Broken Arrow 46K F50-59: Pursey Holds Off a Late Charge to Take the Title
- Debbie Pursey won the F50-59 field in 9:15:53 (19:27/mi), finishing more than 28 minutes clear of the runner-up.
- Second and third were separated by just 33 seconds — Stephanie Key (9:43:58) edging Akemi Nishimura (9:44:31) after nearly 10 hours on course.
- Miki Higuchi posted the strongest final push, recording the 130th-fastest women's split on the High Camp 2→Finish segment to lock up 4th.
- Eight women finished the F50-59 field across a span of just over 2 hours 31 minutes from first to last.

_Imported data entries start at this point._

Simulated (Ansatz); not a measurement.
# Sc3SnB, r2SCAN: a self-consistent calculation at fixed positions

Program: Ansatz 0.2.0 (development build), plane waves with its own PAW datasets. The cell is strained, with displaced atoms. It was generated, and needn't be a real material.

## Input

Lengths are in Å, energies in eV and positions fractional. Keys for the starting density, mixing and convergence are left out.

Debbie Pursey of Incline Village — racing at altitude she likely knows well — was the class of the F50-59 field from the opening miles. Her gender place among the women's field fluctuated in the 120s through the middle of the race before she steadily climbed back to 125th by the finish, a sign of measured pacing rather than a dramatic fade. At 19:27/mi across 46 kilometers of Sierra Nevada terrain topping out near 8,800 feet, her margin of victory was never really in doubt: 28 minutes and 5 seconds separated her from second place.
The real drama unfolded behind her. Stephanie Key of San Antonio and Akemi Nishimura of South Lake Tahoe ran essentially the same race — Key finishing in 9:43:58 and Nishimura in 9:44:31, a gap of just 33 seconds after more than nine and three-quarter hours of racing. Nishimura actually held the stronger position among the women's field through the early checkpoints, sitting 118th at the first marker, but Key made her decisive move in the back half, climbing from 180th among women at her mid-race low all the way to 136th at the finish. Key's 115th-fastest women's split on the Siberia 2→High Camp 2 segment was a clear indicator of where she found her legs.
Debbie Tarca deserves a mention for one of the more determined efforts in the field: she entered the women's standings at 194th early on and ground her way to 152nd by the finish, a climb of 42 places among the women across the full race. Mindy Hyatt, Whitney Blackmore, and Lora Morton rounded out the eight finishers, Morton completing the course in 11:47:28 — a genuine achievement on a course that demands respect at any pace.